White Sox pay tribute to Black ball players with mural at Bronzeville Metra Station
By J. Coyden Palmer From the Chicago Crusader
Congressman Bobby Rush and officials from the Chicago White Sox and Metra recently dedicated a new 40-foot mural at the Lovanna S. “Lou” Jones/35th St. Station that commemorates and pays tribute to the impact of African Americans on baseball on Chicago’s South Side. The 10-foot-by-40-foot, five-panel mural was commissioned by the Chicago White Sox at the special request of Congressman Rush. It was painted by Chicago artist Billy Jackson with the support of local students. The Illinois Institute of Technology donated work space. The artwork was placed under the Metra viaduct on the north side of 35th Street, which is a block away from U.S. Cellular Field where the White Sox play.
“The story of baseball is the story of our nation,” Congress-man Rush said. “The players in the segregated Negro Leagues along with those who broke the color barrier are portrayed in this mural. They are all heroes whose life stories remind us of the power of sports and baseball in particular to bring us together. I am proud of this magnificent piece of public art.”
Chicago White Sox owner Jerry Reinsdorf grew up as a Brooklyn Dodgers fan and was in the stands when Jackie Robinson broke baseball’s color barrier by becoming the first Black to play in the major leagues. That day had a profound effect on Reinsdorf, who has been arguably the most progressive baseball owner when it comes to giving opportunities to African Americans in key positions. Reinsdorf hired the White Sox first Black manager when he hired Jerry Manuel, in addition to current General Manager Kenny Williams.
“Honoring tradition and celebrating our heritage are important values for the White Sox,” said White Sox Executive Vice President Howard Pizer. “Examples of that heritage surround us at the ballpark each and every day. This mural beautifully illustrates the history and the vital role African Americans, the Negro Leagues and pioneers like Jackie Robinson and our very own Minnie Minoso have played in creating the game we all know and love-baseball.”
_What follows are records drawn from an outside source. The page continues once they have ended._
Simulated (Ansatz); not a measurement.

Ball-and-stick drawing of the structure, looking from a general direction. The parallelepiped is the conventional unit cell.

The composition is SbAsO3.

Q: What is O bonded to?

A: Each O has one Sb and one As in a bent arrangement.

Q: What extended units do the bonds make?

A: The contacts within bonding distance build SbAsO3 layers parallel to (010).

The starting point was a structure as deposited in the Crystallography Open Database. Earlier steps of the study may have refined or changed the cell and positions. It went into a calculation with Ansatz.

For the artist Jackson, 26, he was blown away by the outpouring of support he got for the work. He praised the dozens of young people for their dedication to the project that took two years to complete. Jackson became emotional when talking about the commitment involved in the project. “I got a call for a mural submission so I submitted a proposal not knowing what it was for or who was going to be on it,” Jackson explained. “Once I found out who it was, I was like ‘yes a Negro League mural!’ I would like to thank the Chicago White Sox for the opportunity for me to get an understanding of the Negro League players and their [White Sox] African American players. We can never forget where we came from and we will never forget where we are going as well.”
Metra Acting Chairman Larry Huggins said the positioning of the artwork will be educational for hundreds of thousands every year. A South Side resident himself and a key figure in the annual Chicago Football Classic that features two Historically Black Colleges, Huggins is hoping the mural will inspire African American youth to pickup the sport. “Thousands of Metra riders use this station every year, and hopefully as they walk past this mural they will learn a little something about the African-American baseball players who are such an important part of the area’s rich baseball history” Huggins said.
Among those featured in the mural along with Minoso, are iconic White Sox players Dick Allen, Frank Thomas, Harold Baines and Jermaine Dye along with Negro League founder Rube Foster and players Satchel Paige and Josh Gibson. The mural features an historical South Side timeline, covering the Negro Leagues, the integration of baseball, legendary African American White Sox players, the 2005 World Series Champion White Sox and the future of African Americans in the game.